KARACHI, May 26: The State Bank has failed to contain inflation as it exceeded the central bank’s revised estimate for 2006-07 and is expected to rise further in the next fiscal year.
“FY07 inflation will be in the range of 7.5-7.8 per cent, above the revised target of 6.5 per cent,” forecasts the third quarterly report of the State Bank presented by Governor Dr Shamshad Akhtar at a press conference here on Saturday.
The report said that a focus on tight monetary policy must continue so that inflationary expectations were contained and second-round impacts of these shocks from high food inflation did not permeate to underlying inflationary pressures in the economy.
It said that at least a part of the deceleration in the private sector credit growth seen in FY07 might not persist in FY08.
“The high reserve money growth in FY07, together with the rising demand for private sector credit, raises the risk to a strong resurgence in excess aggregate demand, and consequently inflationary pressures in 2008,” said the report.
The State Bank looks fixed in a situation which finally leads to undesired monetary results. The report said that a large foreign exchange inflow (both in the government and the private sector) had led to a significant increase in NFA (Net Foreign Assets). If not mopped up, these would force the rupee to appreciate and spur undesirable growth in reserve money. Furthermore, attempts for sterilisation would lead to higher interest rates and further inflows.
The report expressed concerns over the current account deficit during the fiscal year 2006-07 which was expected to rise to 4.8 per cent of GDP, up from the earlier forecast of 4.5 per cent. However, the SBP was satisfied with the strong tax growth and hoped that 4.2 per cent of the GDP fiscal deficit target would be met.
It said the GDP growth would exceed the seven per cent target because of higher agriculture growth. The agricultural growth may cross the annual growth target of 4.5 per cent.

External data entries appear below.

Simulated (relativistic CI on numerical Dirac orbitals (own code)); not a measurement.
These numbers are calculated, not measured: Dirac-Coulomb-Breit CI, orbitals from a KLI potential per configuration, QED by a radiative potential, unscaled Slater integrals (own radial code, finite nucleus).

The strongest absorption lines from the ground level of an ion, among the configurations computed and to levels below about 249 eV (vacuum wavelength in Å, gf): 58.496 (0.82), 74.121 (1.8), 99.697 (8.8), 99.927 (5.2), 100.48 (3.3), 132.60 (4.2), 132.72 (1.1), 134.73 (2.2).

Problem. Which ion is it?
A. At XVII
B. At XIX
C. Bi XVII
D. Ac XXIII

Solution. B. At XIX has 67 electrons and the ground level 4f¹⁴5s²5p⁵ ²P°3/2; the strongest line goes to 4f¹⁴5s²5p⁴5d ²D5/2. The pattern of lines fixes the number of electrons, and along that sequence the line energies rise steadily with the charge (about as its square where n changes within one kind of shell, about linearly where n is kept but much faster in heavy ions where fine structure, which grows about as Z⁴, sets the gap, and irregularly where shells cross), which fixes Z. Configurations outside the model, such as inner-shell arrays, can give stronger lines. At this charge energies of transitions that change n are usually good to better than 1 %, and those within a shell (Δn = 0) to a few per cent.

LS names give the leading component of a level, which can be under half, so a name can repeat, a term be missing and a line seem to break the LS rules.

The industrial growth is expected to be stronger than the previous year, although it may not touch the FY07 target. Similarly, the services sector was likely to continue its growth momentum for yet another year.
Considering record subsidised loans for the textile sector, the SBP report said that huge liquidity had diluted the impact of tight monetary policy.
“A total of Rs332.8 billion during Jul-April 28 of FY07 was the gross disbursement from refinancing facility. This support also diluted the monetary stance of the SBP,” the report said.
It suggests that the textile industry needs to be more competitive as it faces increased competition in international markets after the abolition of China-specific textile and clothing safeguards by the EU and the US in 2008.
The State Bank warned that relying on external flows of foreign exchange could be harmful. “It is a source of comfort that the monthly growth in the current account deficit continues to decelerate, and that the current account deficit is likely to be comfortably financed in the short-run, particularly given strong international liquidity flows towards emerging markets,” the report added.
“However, it should also be kept in mind that international capital flows can be volatile, and are sensitive to a host of domestic and global factors (both economic as well as political),” warned the report.